Former players encouraged to support their community rugby league clubs

Paul Wood Shevington Sharks

Former Great Britain international Paul Wood says he would love to see more ex-professionals offer a helping hand to their local community clubs.

The two-time Challenge Cup winner is currently coaching the Under-15s at Shevington Sharks, who are based in Wigan.

Wood even told Love Rugby League that 2022 was his most enjoyable year in rugby to date; that’s including winning Challenge Cups, playing in Super League and being on tour with Great Britain.

There a number of players – past and present – still involved with the community game. Great Britain legend Stuart Fielden is the head coach of Beverley. Castleford hooker Paul McShane is the coach of Hunslet Club Parkside.

“I’m a big advocate of former players going back to their local amateur clubs,” Wood told Love Rugby League.

“It doesn’t have to be coaching. Just getting involved in some capacity and passing their expertise on would be brilliant.

“You don’t have to be a coach. There are loads of roles within a club that people can get involved with. We need more former professional players going back to these clubs.

“In a way, it is our duty to pass our expertise on to the younger generation and it’s only going to benefit us as a nation to teach them the skills we’ve learned in a professional environment in an amateur environment.”

Players and clubs would both benefit from it, insists Paul Wood

Paul Wood Shevington Sharks
Paul Wood with his Shevington Sharks juniors

The former Warrington prop believes the former players would gain a lot from being involved in grassroots just as much as the clubs.

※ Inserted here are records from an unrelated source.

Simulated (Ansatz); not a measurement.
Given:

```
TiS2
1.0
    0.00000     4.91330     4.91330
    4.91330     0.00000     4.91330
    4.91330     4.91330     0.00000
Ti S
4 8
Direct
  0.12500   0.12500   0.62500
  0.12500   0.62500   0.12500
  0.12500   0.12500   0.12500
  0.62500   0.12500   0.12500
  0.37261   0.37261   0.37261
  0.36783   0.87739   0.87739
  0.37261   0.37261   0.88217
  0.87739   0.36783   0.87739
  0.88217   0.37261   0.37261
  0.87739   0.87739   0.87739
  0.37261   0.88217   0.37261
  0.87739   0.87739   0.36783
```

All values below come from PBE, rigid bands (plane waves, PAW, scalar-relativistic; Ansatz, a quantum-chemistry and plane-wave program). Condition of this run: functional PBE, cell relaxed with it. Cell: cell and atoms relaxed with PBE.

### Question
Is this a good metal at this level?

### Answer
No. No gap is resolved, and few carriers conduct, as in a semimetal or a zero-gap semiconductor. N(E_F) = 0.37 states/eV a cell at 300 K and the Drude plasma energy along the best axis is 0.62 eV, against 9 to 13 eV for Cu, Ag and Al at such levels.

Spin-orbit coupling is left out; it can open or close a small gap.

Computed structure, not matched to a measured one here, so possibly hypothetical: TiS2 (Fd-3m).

“When players are retired from the game or coming towards the end of retirement, as much as sometimes you are ready to leave the sport after being involved for a long time, just to go cold turkey all together can be difficult,” Wood explained.

“It offers you an opportunity just to stay involved in the sport from a community level – not only are you giving back but its good for the players as well.

“Not only are you passing your experiences on, but you can work on yourself as well. You can get used to speaking to big groups of people, organising stuff; and making phone calls and arranging matches so it learns you a lot of qualities as well. You get a lot out of it yourself.

“There are so many roles available. You don’t have to be a coach, you can do anything.”

The fixture lists have been released for the 2023 National Conference League season.

The flagship Rugby League Community Game competition, which began in 1986, now consists of 46 clubs and four divisions with the new season commencing on Saturday, March 4.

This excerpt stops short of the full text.